After allowing FDI by foreign carriers in their Indian counterparts, the government has put in place provisions to prevent Indian airlines from being controlled and managed by the foreign investor.
Several changes have been carried out in the existing rules or Civil Aviation Requirements, including one which clearly states that a passenger airline ‘shall not enter into an agreement with a foreign investing institution or a foreign airline, which may give such foreign investing institution or foreign airlines or others on behalf of them, the right to control the management of the domestic operator.’
It also says that the foreign investing institution or entity, including a foreign airline would not have more than one-third representation in the Board of the Indian carrier, official sources said.
The amendments to the relevant CARs came in the wake of fair-play regulator Competition Commission of India stood by its observation about Abu Dhabi carrier Etihad gaining joint control in Jet Airways and ‘significant’ rights to appoint directors with a 24 per cent stake purchase.
Apart from these amendments, the government also tightened the norms for companies planning to launch an air carrier to ensure that they have the necessary financial backup and
These changes came as two airlines -- Kingfisher and Paramount -- went bust.
The changes in the existing CARs included that the entire equity amount would have to be available a company which wants to start an airline, at the time it applies for a No-Objection Certificate from the Civil Aviation Ministry.
At present, the paid-up capital required by a company which plans to fly large aircraft (over 40,000 kg) is Rs 50 crore (Rs 500 million).
For those which want to fly planes having less than 40,000 kg weight, the amount is Rs 20 crore (Rs 200 million).
The amended CAR says that full equity as required should be available with the company at the time of initial NOC to demonstrate their commitment, seriousness and genuineness.
It also says there may be no need for further enhancement of equity if the paid-up equity or reserves of Rs 100 crore (Rs 1 billion) was available with the airline.

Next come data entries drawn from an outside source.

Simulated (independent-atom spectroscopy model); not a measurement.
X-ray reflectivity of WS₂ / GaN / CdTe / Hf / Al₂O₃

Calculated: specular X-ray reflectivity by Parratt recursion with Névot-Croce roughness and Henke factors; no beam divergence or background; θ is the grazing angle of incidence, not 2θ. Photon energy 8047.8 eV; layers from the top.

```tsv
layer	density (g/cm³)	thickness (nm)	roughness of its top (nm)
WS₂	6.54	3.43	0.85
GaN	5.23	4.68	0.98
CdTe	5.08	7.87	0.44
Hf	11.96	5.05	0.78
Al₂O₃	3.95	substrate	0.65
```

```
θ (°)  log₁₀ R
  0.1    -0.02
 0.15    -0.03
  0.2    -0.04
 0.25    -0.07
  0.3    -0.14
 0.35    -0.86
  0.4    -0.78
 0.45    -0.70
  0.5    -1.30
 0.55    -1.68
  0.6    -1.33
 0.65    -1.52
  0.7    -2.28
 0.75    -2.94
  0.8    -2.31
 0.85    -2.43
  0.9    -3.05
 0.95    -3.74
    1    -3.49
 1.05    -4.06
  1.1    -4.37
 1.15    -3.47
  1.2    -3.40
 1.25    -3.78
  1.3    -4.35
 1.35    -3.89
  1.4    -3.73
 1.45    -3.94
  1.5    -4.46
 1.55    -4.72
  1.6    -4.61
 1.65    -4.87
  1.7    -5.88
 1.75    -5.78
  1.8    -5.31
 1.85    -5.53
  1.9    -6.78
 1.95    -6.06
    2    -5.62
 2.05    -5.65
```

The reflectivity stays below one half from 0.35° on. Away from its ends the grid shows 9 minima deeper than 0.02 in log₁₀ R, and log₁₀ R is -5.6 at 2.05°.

The amended rules also say that all foreign nationals, including top officials like chief executive officer, chief financial officer or chief operating officer, would require to be security vetted by Home Ministry.
The changes which have been made in the CAR are part of a long-drawn process being carried out by the ministry to tighten rules to allow financially-strong companies only to enter the civil aviation arena, the sources said.